The Role of 1031 Exchanges

A 1031 exchange offers a strategy for deferring capital gains taxes by reinvesting the proceeds from your property sale into a "like-kind" asset, which could include a DST. This deferral can help preserve more capital for reinvestment, which enhances its appeal amid taxes that often reach 20% or more, depending on tax brackets and state tax rules.

Investing Across State Lines

One of the most significant benefits of moving into DSTs is the ability to invest across state lines without acquiring properties directly, a process that can be cumbersome and entail varying tax implications. This diversification can mitigate risks inherent in a single market and provide exposure to high-growth areas. For instance, states like Florida and Texas, which have no state income tax, are attractive locations for DST investments and are witnessing significant population growth.

Simplifying Property Management

Engaging with DSTs shifts the responsibility of property management to professional sponsors. These sponsors manage leasing, maintenance, and future sales, allowing you to enjoy the benefits of property ownership without direct, hands-on management. This structure is ideal for investors seeking a passive income stream, particularly those who previously bore the burden of direct property management.

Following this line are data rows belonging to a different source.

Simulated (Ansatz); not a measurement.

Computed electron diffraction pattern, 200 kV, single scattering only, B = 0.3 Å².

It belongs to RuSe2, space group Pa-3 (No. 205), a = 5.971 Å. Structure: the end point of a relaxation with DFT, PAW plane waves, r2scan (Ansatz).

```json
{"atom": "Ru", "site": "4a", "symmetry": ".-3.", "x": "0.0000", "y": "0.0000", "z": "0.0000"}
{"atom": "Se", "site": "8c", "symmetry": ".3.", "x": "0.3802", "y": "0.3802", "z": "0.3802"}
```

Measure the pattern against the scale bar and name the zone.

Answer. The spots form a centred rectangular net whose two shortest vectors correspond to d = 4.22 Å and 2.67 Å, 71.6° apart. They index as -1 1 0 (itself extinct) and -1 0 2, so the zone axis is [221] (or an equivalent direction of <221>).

Mitigating Risks and Considerations

While DSTs offer rewards, it's essential to acknowledge the illiquidity and inflexible nature of these investments. The holding periods can range from five to ten years, requiring investors to commit their capital for extended durations. High fees and limited control over property management can also be potential disadvantages, underscoring the need for thorough due diligence and consultation with financial advisors.

Conclusion

Selling rental property and transitioning into multi-state real estate through DSTs presents a prudent option for investors seeking diversification, tax efficiency, and passive income. By leveraging 1031 exchanges, reducing direct management burdens, and tapping into geographically diverse markets, investors can recalibrate their real estate strategies to align with broader financial goals. As always, engaging with experienced financial advisors ensures that such transitions align with your unique risk tolerance and investment horizons.